Boat Makes Three

Puzzle Pieces

© Will McLendon / RumBum.com

As we limped back to the marina, our mast perched across the deck and sails crumpled around it, the whole thing lashed to the boat with various bungee cords, I felt my heart sinking into my belly. All the work that we’d put into Annabel Lee, all the hours we’d spent sanding and painting, and the money we’d spent on various repairs, and this was how she rewarded us? I couldn’t help but take it personally, even though I knew such thinking was irrational. 

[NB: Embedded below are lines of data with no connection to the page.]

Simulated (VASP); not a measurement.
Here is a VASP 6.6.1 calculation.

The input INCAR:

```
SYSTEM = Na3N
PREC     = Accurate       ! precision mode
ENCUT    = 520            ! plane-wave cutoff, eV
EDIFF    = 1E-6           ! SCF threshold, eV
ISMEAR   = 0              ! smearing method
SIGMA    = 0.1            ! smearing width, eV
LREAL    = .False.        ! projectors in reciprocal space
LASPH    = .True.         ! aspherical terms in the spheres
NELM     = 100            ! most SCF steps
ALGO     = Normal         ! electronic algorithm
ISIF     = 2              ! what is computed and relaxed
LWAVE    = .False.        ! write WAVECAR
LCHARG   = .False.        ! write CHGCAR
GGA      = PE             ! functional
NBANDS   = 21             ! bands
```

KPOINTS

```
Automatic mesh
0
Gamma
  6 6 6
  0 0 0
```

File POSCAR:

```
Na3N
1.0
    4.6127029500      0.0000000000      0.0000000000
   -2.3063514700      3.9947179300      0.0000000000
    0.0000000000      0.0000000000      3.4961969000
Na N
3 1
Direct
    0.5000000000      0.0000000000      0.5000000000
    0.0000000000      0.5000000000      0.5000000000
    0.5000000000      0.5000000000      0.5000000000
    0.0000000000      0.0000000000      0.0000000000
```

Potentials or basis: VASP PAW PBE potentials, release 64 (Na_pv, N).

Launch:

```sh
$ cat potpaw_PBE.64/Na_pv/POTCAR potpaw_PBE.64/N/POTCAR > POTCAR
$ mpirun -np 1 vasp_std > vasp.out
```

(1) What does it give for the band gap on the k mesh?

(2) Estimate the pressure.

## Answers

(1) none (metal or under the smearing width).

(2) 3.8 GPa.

The dismasting had nothing to do with anything we had or hadn’t done – it was simply a matter of a little bit of salt water getting into a tiny crevice in the bolt that held the forestay to the bow of the boat.  A little bit of salt water that had caused the whole piece to rust out on the inside. It looked fine on the outside.

Oddly, nobody seemed to notice that there was something wrong with our boat as we rounded the tip of M Dock at Camachee Cove. I had imagined droves of people flocking to the end of the dock, all shaking their heads in disbelief as they watched the mastless sailboat come in to dock. Will sat on the bow, ready to jump off and get us tied up.

Once at the dock, we went through the motions of putting the things back together without really talking.  My mind had already been through a whole range of emotions: from happy that nobody got hurt to devastated that the boat we’d spent so much time and money on seemed to be falling apart around us. 

As we removed the sails and folded them on the dock, I thought about how, just over a year ago, we had taken inventory of everything on the boat – spread the sails out in the yard of our house in Fort Lauderdale and gone through the boxes of random pieces and parts that had come with the boat, trying to piece together the puzzle of Annabel Lee. Now, it was as if we were undoing it all.  

“What are you thinking?” Will asked after a while.

“About selling the boat,” I said.

He just looked at me for a few minutes and then continued taking apart the roller-furling gear. “Don’t you think that’s an overreaction?” he finally asked.

“Maybe.” As we worked, I tried to catalogue in my mind what needed to be done next. First, the broken piece needed to be replaced, along with every other piece with a similar function and of a similar age, then the mast step, which was now just a twisted piece of stainless steel that had been ripped out of the deck, needed to be bent back into place and the bolts holding it on re-bedded. The fiberglass, where the mast had crashed into it, would need repair. With our busy work schedules, it would take several weeks before we could get the boat back into working order.

Later that night, over a glass of wine, it was little easier to look at this objectively. Maybe the repairs wouldn’t be so bad. All we had to do was roll our sleeves up and get to work – it wasn’t like we’d hadn’t done the same thing a million times before.